Local residents hoping to get first crack at a state-of-the-art wireless Internet network destined to blanket the Peninsula will need to cool their heels a little longer.
San Carlos and Palo Alto announced in February that they had signed on to become test cities for Wireless Silicon Valley, a planned network of Wi-Fi access that would extend from Daly City to Gilroy. At that time, officials believed the testing equipment would be up and running within 90 days, but it’s been nearly 120 days, with no installation in sight.
“I think they had some rather aggressive dates, but now they’re being a little more cautious,” said Brian Moura, chairman of the San Mateo County Telecommunications Authority, referring to contractors with Silicon Valley Metro Connect, the company that will provide the wireless service.
The delays come at a time when EarthLink has rescinded plans to bring citywide wireless access to San Francisco, leaving politicians blaming one another for the deal’s disintegration.
While “there was probably some expectation the systems would be up sooner,” Metro Connect officials acknowledge that they have been working behind the scenes to design a system tailored to each city’s users, according to Anne-Marie Fowler, principal at Metro Connect.
“A lot of people are getting Wi-Fi phones, want to try Voice over IP, or they work out of their homes, so they want higher-speed connections,” she said.
Metro Connect is also hoping to create Web portals tailored to each city that offer users an array of links to local amenities and information.
Once it’s operational, the system will offer monthly plans with a variety of bandwidth options, with costs ranging from free to $79.95 per month.
In San Carlos, the wireless network would be launched in a square-mile zone roughly bounded by Holly Street, Industrial Road, Howard Avenue and Alameda de las Pulgas. In Palo Alto, wireless access would be available along parts of University Avenue, as well as city buildings on Hamilton Avenue and parts of El Camino Real.

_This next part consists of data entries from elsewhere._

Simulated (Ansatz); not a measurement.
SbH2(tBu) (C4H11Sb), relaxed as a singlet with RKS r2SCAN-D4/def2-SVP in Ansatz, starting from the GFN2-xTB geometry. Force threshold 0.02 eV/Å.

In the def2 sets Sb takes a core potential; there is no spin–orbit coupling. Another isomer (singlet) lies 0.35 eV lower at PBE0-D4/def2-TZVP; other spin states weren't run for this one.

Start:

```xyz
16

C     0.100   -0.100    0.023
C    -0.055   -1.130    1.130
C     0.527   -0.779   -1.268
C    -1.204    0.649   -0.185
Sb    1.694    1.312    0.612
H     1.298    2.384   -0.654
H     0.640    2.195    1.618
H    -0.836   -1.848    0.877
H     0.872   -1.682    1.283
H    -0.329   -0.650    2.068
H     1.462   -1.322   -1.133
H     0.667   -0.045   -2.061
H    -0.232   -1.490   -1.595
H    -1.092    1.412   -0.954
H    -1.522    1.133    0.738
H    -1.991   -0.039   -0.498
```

Those testing zones could be operational by the end of 2007. The original testing phase was scheduled to last 120 days, but now could be as short as 30 days or as long as 90 days, after which the whole regional network would launch, Fowler said.
Meanwhile, attorneys have been working hard to hammer out the legal language in the wireless agreement that has yet to be signed by cities in the San Mateo and Santa Clara County coverage areas, according to SAMCAT attorney Greg Rubens.